NEW YORK (WABC) -- In honor of Women's History Month, Eyewitness News reporter Kristin Thorne spoke with the woman who made it possible for women to join the FDNY. Brenda Berkman was on a mission then and still is to make sure women are recognized for what they have done and can do.
"I don't think we're at the point yet as a society, as a world, where we truly listen to and respect women's voices," Berkman said.
Eyewitness News met with Berkman at the site of the Women's Rights Pioneers Monument in Central Park - a monument that Berkman helped become a reality.
The monument of Sojourner Truth, Susan B. Anthony and Elizabeth Cady Stanton is the first and only monument to women in Central Park. It was unveiled in August 2020 on the 100th anniversary of the 19th Amendment, which gave women the right to vote.
Berkman recounted how in 1978 she brought a federal lawsuit against the City of New York to make the physical portion of the FDNY Academy entrance exam more related to the job functions of a firefighter.
Berkman won the lawsuit, which paved the way for herself and 40 other women to enter the FDNY Academy in 1982.
"There were a lot of problems in those days - death threats, tampering with protective gear," Berkman said.

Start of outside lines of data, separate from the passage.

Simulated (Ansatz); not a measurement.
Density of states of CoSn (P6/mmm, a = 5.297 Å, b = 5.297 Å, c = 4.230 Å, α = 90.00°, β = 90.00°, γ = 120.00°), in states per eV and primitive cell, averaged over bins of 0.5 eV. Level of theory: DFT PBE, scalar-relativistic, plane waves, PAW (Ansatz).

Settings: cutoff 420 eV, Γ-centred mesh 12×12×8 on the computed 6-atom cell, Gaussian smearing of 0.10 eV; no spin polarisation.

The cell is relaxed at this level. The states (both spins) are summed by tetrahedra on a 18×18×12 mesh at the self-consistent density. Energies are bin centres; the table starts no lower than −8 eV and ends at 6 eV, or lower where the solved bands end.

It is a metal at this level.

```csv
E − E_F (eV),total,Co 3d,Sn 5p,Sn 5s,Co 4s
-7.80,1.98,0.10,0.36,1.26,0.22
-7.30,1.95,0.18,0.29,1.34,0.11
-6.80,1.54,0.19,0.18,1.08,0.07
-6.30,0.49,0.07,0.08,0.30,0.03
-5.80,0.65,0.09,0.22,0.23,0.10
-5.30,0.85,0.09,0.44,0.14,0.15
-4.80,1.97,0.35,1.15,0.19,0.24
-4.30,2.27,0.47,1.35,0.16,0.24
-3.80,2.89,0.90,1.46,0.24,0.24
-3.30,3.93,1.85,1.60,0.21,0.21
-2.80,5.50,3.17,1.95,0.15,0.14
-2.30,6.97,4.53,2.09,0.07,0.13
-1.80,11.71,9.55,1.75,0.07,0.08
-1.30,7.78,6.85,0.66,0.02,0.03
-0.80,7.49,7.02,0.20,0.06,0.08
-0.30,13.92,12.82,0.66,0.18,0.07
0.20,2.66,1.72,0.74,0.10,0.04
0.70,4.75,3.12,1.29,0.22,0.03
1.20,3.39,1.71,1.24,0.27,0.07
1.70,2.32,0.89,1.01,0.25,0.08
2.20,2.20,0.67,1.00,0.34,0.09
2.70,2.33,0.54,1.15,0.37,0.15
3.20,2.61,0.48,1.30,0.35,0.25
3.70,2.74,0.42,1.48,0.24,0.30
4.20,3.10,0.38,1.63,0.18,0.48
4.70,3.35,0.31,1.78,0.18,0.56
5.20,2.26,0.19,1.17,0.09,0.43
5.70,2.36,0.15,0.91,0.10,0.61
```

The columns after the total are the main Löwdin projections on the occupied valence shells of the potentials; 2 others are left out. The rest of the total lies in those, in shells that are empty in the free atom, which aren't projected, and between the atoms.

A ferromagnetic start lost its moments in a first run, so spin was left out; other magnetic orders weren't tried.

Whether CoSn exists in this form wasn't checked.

In 1982, Berkman also created a group for women in the FDNY - United Women Firefighters. The organization is still active today.
Berkman also works with a group called Monumental Women, which is seeking to write women back into New York City's history. Members of the group are documenting all the places in the city where influential women lived or did something historic and are encouraging the city to erect tributes at those locations.